Forum Moderators: phranque
I'm also more interested in the technical aspects of your server performance Markus.
Any threads you wanted to start on that subject I'm sure would be well supported....
TJ
[edited by: Woz at 10:46 pm (utc) on Mar. 17, 2006]
[edited by: tedster at 4:39 pm (utc) on May 28, 2007]
"Results 0 to 20 out of 95 results are shown below"
I can't stop laughing, lol, really, you get it?
Please, tell me you understand the funny part.
This guy is zero based, like a real programmer! :) :) :)
(BTW, there are 20 results, not 21, like it would in zero based array)
1. Approving and editing 20,000 images/day
2. BLocking 1000 nigerian russian scams, escorts etc per day.
3. Blocking fake accounts, trouble makers etc.
4. 100k+ edits/modications/day
5 to 10% of yahoo's and the industries total signups are scams escorts etc. I'd guess these guys steal on the order of $100-400 million per year from the industry.
One question from me=
AI- artificial intelligence?
The only bits and pieces I know about this is the fact that a php based forum website can install an AI system where an artificial "member" answers questions, etc.
I'm showing my ignorance on the matter, I know....
Can anyone enlighten us on what AI means in Markus' case?
There are tools around which can, for example, recognise flesh tones in images. You can spot porn images with about 60% accuracy with those. With a long memory you may remember back about 10 years an academic project that scouted for porn images on the Web to see if it could be done automatically, and it was quite good!

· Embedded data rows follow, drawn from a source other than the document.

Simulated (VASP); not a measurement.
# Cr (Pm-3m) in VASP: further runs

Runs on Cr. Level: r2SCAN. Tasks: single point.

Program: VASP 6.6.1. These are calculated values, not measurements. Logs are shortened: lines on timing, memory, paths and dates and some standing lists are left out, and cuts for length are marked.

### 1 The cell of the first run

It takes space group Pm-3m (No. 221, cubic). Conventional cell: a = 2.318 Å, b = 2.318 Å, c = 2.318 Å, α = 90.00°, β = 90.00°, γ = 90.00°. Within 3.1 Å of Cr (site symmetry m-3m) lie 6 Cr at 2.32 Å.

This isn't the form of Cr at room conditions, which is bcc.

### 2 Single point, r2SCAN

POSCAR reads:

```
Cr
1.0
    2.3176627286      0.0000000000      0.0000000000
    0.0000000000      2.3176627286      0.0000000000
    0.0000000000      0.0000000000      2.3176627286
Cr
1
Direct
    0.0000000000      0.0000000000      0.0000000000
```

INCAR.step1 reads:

Another clue: most scammers are bloody stupid BTW: you can recognise them not by the content of their posts, etc, but by the great big boots and clown costume that they are wearing when they come to your door. In technical terms, a big clue about dodgy input is "out of band", ie not within the message at all.
For example, my SPAM filter is able to reject 10,000 SPAMs a day and let in the 10-or-so ham by checking simple things like valid return addresses, and if the senders are on any block lists, not by checking the content of the mail at all. I can dump the few that get through very easily by doing that by eye!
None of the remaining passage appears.